Yet our priorities lie in buying ugly sweaters that the recipient will never wear and investing in gift certificates when we have no other ideas. Given our globalized world and the advent of the Internet, this crisis can no longer be attributed to ignorance. It is an informed and calculated form of neglect and avoidance.

I have all the typical gripes about unnecessary consumerism, decorative competitions and crazed mothers stampeding over others to procure limited edition toys. But I like the holidays. They’re sentimental and heartwarming—and this comes from a person who cannot be called religious be any stretch of the imagination.

This makes the mean-hearted and pompous remarks made by those who claim to be the exclusive guardians of Christmas even more unbearable around this time of year. The War on Christmas is of particular academic interest to me, namely because it is a telling social commentary on cultural dissonance. But there is also entertainment value in the inherent hypocrisy and lunacy involved. Seriously, I spend time over the holidays eating cookies and watching Fox News. It never fails to bring out gems like this, from Bill O’Reilly:

“See, it’s all part of the secular progressive agenda, to get Christianity and spirituality and Judaism out of the public square. Because if you look at what happened in Western Europe and Canada, if you can get religion out, then you can pass secular progressive programs like legalization of narcotics, euthanasia, abortion at will.”

The conservative organization, American Family Association, is now putting out a “Naughty or Nice Christmas List,” which exhorts buyers not to shop at stores that wish you “Happy Holidays.” The organization has boycotted many stores including Sears, Target and Wal-Mart for not specifically mentioning Christmas on their websites or playing Christian music in their stores.

Every year, there are also tremendous legal fights surrounding the public display of religious symbols. Many court cases, like ACLU v. Allegheny and Lynch v. Donnelly, have struggled with the demarcation between the secular and the religious.

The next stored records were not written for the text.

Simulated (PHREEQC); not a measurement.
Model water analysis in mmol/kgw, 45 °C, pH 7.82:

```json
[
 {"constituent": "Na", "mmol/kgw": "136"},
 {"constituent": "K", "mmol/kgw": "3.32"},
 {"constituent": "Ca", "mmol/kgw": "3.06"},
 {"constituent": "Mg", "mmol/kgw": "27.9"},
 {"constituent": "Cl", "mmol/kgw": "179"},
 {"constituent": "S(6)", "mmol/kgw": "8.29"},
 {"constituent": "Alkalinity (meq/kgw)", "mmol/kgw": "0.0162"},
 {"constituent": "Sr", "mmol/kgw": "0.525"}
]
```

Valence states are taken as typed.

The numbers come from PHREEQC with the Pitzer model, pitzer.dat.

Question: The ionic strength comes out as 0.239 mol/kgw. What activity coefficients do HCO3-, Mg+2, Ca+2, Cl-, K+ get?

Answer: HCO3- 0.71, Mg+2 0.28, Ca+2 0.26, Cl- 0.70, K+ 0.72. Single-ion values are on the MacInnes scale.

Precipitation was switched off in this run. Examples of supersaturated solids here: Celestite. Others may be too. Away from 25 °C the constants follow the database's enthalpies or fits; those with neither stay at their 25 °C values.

Ultimately, this war on Christmas is a war on information. It has spawned because phrases have been repeated ad nauseum and taken to be true. Here are several misconceptions I wish to clear up before the war on Christmas begins this year:

  1. No one is trying to take away Christmas from any individual believer. The legal battles over Christmas simply ensure that we have, as Kant would say, a “disinterested public sphere” wherein one religion is not given preference over another. Please remember this paradox: the only guarantee of religious liberty is secularism.
  2. Children are still allowed to pray in school. It is part of their free speech. Engel v. Vitale states that the only prayer not allowed in schools is institutional prayer. This occurs when a teacher requires the prayer or subjects students to prayer as a “captive audience.”
  3. This time of year is not exclusively for Christians, and never was. It is, of course, your right to pressure stores into playing obnoxious pop remixes of hymns, but it is not your right to insist that everyone must conform to your conception of the winter solstice. It is for everyone: Jews, Hindus, Muslims and nonbelievers.
  4. When Christmas is not imposed in schools or flaunted on public property, you are not being victimized. You may still believe whatever you wish to believe on your own time and without the aid of taxpayers’ dollars. But to insist that 78 percent of the nation is “oppressed” because they can’t implement their own beliefs on others is total foolishness.

But then again, this War on Christmas has never been about restoring the true meaning of Christmas. It has and will continue to be about rallying against something, even if that something is as benign as “Happy Holidays.” If people are willing to fight for something around this time of the year, shouldn’t it be something worthwhile? Let’s get working on those water filtration systems. Let’s give money to the rebuilding in New Orleans. It isn’t what holiday you’re celebrating, if any at all: it’s what you do with it.